What I do as a Machine Learning Engineering

Henrique Peixoto Machado
3 min readJan 29, 2021

The data field is relatively new, and I still feel that a lot of people that are trying to break into the field have a lot of doubts about what each role does exactly.

So to explain what a machine learning engineering does I’ll need to explain the other two most common roles of data science.

Data engineering:

First let’s start with the data engineering, I see a lot of companies wanting to hire data scientist but what they actually need is a data engineering. They are responsible for structuring where and how the data will be stored. They do this by creating data pipelines so that the data can be storage on a tool that makes it of easy access and also before store correct some mistakes that the data might have.

It’s important to point out that this is one of the most important roles in the whole data world, because if you don’t have good structure and available data the machine learning engineering and the data scientist won’t be much of a help.

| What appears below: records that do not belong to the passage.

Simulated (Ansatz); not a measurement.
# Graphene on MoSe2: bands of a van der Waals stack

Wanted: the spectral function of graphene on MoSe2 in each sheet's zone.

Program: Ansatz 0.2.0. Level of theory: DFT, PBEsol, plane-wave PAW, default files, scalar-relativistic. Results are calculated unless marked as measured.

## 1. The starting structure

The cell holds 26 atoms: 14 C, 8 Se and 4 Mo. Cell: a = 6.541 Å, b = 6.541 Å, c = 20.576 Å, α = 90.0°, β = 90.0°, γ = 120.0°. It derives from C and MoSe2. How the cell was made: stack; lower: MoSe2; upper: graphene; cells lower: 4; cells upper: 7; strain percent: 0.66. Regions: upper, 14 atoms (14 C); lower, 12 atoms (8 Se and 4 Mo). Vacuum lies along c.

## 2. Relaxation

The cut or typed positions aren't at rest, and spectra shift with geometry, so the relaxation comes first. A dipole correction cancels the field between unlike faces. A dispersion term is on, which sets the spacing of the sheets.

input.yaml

Once I was asked to build a time series model to predict monthly sales, I told that I needed at least 2 years of data and they said no problem, but when they shown me the data was all on excel files, like a 100 excel files, for this problem I spent a month to put everything organized on a single file and about a week to actually build the model.

Data scientist:

The second famous data science role is the data scientist, in most companies today the data scientists have only one goal, that is to build the best machine learning model he can think of, because most companies have custom problems so they need a custom solution, and believe me, that is not always easy.

Machine Learning Engineering:

So with these two concepts explained is easy to tell what a machine learning engineering does, that is a little bit of both.

Most of the data scientist today when are building a awesome custom model they don’t think how they will productize the model, some still code in R, that won’t go into production, so after they build the model, the machine learning engineering is responsible to make this model talk with all the other applications on the cloud, making sure that even with the changes the model stays the same but also talk with the cloud tools.

To make things more clear, let’s imagine a app that has can identify faces, how this product would be build:

1- First the DevOps team would go ahead and build the app, that would send the picture to the cloud.

2- On the cloud the data engineer would create a backend to save the pictures and also store the app that was created.

3- The Data scientist would focus only on building the best face recognition model.

4- And after all of that would come a machine learning engineer to put that model into the cloud, structure a pipeline that every time a photo would appear on the cloud they would trigger the model and send the response to the app.

I am one of those people who love a challenger, so I love that today part of my job is to deal a little bit with everything that is being made. But I gotta say if you ever want to become a good machine learning engineer you will have to be able to learn all kinds of different abilities all the time, some projects you will dive into DevOps, other times lose sleep over a pipeline and other times go crazy about which model to use.

I hope I could make clear a little bit what which data role does, and I hope you enjoy it. Until next time!

--

--